Big Oil Moves To Natural Gas

on Thursday, November 11, 2010 at 5:28 PM

With all the controversy surrounding new offshore drilling projects, and with older fields producing less crude oil, major oil companies are increasingly betting their futures on natural gas, reports AP.

Their focus has moved to natural gas because it burns cleaner than oil and it is increasing being used to fuel electricity and transportation.

Chevron recently made a $4.3 billion deal to buy up natural gas fields in the Northeast, while Exxon Mobil bought XTO Energy to become America’s largest producer of natural gas. Royal Dutch Shell expects natural gas to make up half its total global production in two years, AP reports.

With our oil reserves depleting, the move to natural gas is a natural progression. It will also allow oil companies to be less dependent on OPEC countries — since those nations control less than half the natural gas reserves.

“The Energy Information Administration expects worldwide natural gas production to increase 46 percent from 2007 to 2035, compared with a 30 percent increase in world production of crude and natural gas liquids,” AP reported.

While the United States doesn’t use natural gas as a primary source of fuel for its transportation needs (largely for city buses and garbage trucks), about three in five American homes use it for heat.

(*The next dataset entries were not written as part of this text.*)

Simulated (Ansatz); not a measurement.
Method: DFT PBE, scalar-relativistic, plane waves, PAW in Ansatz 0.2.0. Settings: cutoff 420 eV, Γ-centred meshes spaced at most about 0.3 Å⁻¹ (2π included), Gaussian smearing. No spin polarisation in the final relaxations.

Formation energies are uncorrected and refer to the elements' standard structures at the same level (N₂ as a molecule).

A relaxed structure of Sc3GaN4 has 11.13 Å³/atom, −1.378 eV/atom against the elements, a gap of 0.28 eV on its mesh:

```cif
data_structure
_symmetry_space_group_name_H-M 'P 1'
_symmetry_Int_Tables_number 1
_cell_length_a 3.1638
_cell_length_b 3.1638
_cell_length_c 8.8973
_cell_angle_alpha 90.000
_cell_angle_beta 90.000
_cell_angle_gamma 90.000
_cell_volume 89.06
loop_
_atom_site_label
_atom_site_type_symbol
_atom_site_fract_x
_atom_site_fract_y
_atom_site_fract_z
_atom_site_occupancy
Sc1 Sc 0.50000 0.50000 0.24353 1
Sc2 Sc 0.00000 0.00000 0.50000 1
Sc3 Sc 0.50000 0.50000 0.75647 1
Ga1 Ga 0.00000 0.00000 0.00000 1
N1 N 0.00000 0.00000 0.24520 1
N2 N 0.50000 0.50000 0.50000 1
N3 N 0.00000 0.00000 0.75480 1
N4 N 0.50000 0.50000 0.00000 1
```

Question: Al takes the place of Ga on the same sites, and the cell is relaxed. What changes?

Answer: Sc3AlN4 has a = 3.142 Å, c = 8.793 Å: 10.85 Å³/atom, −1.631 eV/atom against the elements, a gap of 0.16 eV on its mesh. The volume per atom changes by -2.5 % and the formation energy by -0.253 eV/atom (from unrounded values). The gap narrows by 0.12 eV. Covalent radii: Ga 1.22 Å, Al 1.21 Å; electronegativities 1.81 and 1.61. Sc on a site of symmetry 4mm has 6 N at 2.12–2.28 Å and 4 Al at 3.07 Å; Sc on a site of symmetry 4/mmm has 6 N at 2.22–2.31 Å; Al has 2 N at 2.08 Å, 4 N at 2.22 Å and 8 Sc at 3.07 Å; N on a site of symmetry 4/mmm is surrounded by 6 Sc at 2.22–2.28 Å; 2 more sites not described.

Natural gas is also used to generate 23 percent of electricity in the U.S, a number which is ever increasing.

Given the amount of new natural gas found in the country recently, experts say the U.S. is sitting on enough fuel to last the country for the next century.

USA Today reports, “While natural gas isn’t renewable like ethanol, there’s lots of it. Reserves point to at least a 60-year supply, says the Natural Gas Supply Association. Only 56 percent of crude oil for U.S. refineries comes from North America, compared with 98 percent of the natural gas consumed. About half of all American homes are equipped for natural gas.”

Natural gas hasn’t been explored enough as a transportation alternative in the U.S., especially compared to Europe, and that needs to change. While the U.S. only has about 1,500 natural gas fueling stations in the country as of 2008, Europe is a different story. Germany alone has nearly 800 stations. Even tiny Macedonia at the south-east of Europe has more than 200 natural gas stations, reports Pure Green Cars.

“In European Union, there are roughly 1, 000, 000 natural-gas-powered vehicles – about 10 percent of the world’s total and at least six times the number in the United States. Almost 40 percent are in Italy, where a large market has developed since the 1930s.”

“European manufacturers have been aggressively pushing natural gas cars. Almost every automaker in Europe offer at least one natural gas model,” Pure Green reports.

Natural gas is also one of the cleanest burning alternative fuels available. Its exhaust emissions are much lower than gasoline-powered vehicles. “Smog-producing gases, such as carbon monoxide and nitrogen oxides, are reduced by more than 90 percent and 60 percent respectively and carbon dioxide, a greenhouse gas, is reduced by 30 percent-40 percent,” Pure Green reports.

“In addition, commercially available medium- and heavy-duty natural gas engines have demonstrated over 90 percent reductions of carbon monoxide (CO) and particulate matter and more than 50 percent reduction in nitrogen oxides (NOx) relative to commercial diesel engines,”
Pure Green cars continues.

To add to the advantages, natural gas is also cheap. And the U.S. Department of Energy expects natural gas prices to stay low, while the price of petrol and diesel are rising.

Given that natural gas cars already exist and sell in Europe and Asia, the move to this alternative fuel in the U.S. isn’t that difficult.

The fuel is cheaper, cleaner and plentiful. We think the big oil companies may be on to something.